Captured via an onboard GoPro camera during Falcon Heavy’s June 25th launch of the USAF Space Test Program-2 (STP-2) mission, the minute-long cut shows off a light show more indicative of a spacecraft entering hyperspace than the slightly more mundane reality. Shortly after SpaceX posted the reentry video, CEO Elon Musk followed up with a video showing a fairing’s gentle landing in Ms. Tree’s net. More likely than not, the fairing with the camera attached and the fairing that became the first to successfully land in Mr. Steven’s (now GO Ms. Tree’s) net are the same half. Regardless, the videos help document a major step forward towards SpaceX’s ultimate goal of fairing reuse.

“In a pleasant, last-minute surprise, SpaceX fairing recovery vessel Mr. Steven has departed Port Canaveral for its first Falcon fairing catch attempt in more than half a year. The speedy ship has already traveled more than 1250 km (800 mi) in ~48 hours and should soon be in position to attempt recovery of Falcon Heavy Flight 3’s payload fairing halves.

Over the last week or two, Mr. Steven has been officially renamed to GO Ms. Tree, a strong indicator that Guice Offshore (GO) – a company SpaceX is heavily involved with – has acquired the vessel from financially troubled owner/operator Sea-Tran Marine. With this likely acquisition, nearly all of SpaceX’s non-drone ship vessels are now leased from – and partially operated by – GO. The name change is undeniably bittersweet for those that have been following Mr. Steven’s fairing recovery journey from the beginning. However, it’s also more than a little fitting given that the vessel switched coasts and suffered an accident that forced SpaceX to replace the entirety of its arm-boom-net assembly. Much of Mr. Steven – now GO Ms. Tree – has been replaced in the last few months and with any luck, the vessel is better equipped than ever before to snag its first Falcon fairing(s) out of the air.”

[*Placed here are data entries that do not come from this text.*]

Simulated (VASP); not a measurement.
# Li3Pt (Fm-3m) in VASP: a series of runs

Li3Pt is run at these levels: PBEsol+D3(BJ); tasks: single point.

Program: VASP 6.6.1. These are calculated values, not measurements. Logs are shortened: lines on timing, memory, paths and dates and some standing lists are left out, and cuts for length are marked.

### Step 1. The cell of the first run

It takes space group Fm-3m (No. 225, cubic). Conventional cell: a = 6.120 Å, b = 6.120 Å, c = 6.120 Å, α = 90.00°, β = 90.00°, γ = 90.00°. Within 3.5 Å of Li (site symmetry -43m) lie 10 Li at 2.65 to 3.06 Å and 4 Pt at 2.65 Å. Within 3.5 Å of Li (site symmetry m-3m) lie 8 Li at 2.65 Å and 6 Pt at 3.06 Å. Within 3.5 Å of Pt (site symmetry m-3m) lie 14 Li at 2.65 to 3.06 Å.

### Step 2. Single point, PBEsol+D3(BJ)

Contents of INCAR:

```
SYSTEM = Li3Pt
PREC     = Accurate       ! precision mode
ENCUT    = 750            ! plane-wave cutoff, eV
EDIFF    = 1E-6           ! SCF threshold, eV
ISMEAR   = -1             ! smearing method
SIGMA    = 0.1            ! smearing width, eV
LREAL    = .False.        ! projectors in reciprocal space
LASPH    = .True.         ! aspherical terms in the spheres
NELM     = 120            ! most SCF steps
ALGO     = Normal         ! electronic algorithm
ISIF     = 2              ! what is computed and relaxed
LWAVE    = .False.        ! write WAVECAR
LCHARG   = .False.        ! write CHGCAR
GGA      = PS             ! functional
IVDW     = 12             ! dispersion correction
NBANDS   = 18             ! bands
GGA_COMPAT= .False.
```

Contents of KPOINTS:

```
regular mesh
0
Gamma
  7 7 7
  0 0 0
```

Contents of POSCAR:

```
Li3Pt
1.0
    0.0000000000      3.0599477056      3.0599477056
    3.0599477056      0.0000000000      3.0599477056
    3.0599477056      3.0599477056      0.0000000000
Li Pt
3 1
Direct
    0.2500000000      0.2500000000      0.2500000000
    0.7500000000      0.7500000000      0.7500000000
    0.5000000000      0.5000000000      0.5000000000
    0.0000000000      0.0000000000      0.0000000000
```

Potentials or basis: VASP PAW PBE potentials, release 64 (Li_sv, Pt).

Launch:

— Teslarati.com, June 24th

As they say, the rest is history. Some 60-75 minutes after Falcon Heavy lifted off from Pad 39A on June 25th, Ms. Tree successfully caught a parasailing fairing for the first time ever, just barely snagging one of the two halves at the very edge of the ship’s net. Two days later, Ms. Tree arrived back at Port Canaveral. Another 24 hours after that, the intact, dry fairing half was safely lifted onto land and transported to a local SpaceX facility dedicated to analyzing (and eventually refurbishing) recovered Falcon fairings.

With any luck, the successful catch will prove that the years of work have been worth it, demonstrating that fairing halves caught – rather than fished out of the ocean – are structurally sound and clean enough to be quickly and affordably reused. While Falcon fairings have been estimated to take up less than 10% of the material cost of Falcon 9 production (~$6M, $3M/half), the manufacturing apparatus needed to build them takes up a huge amount of space. Additionally, the process of oven-curing huge, monolithic carbon fiber fairings introduces fundamental constraints that physically limit how quickly they can be built.

Fairing reuse would be an invaluable benefit for SpaceX’s internal Starlink launches, of which dozens and – eventually – hundreds will be needed to build an operational constellation of satellites. Thanks to the wonders of Falcon 9 Block 5 booster reuse, the internal cost of a flight-proven booster is essentially just the cost of refurbishment and then the propellant and work-hours needed to launch it. What remains is the cost of the expendable Falcon upper stage (unlikely to be recovered or reused) and payload fairing, now reasonably consistent at landing intact on the ocean surface but yet to demonstrate practical reusability.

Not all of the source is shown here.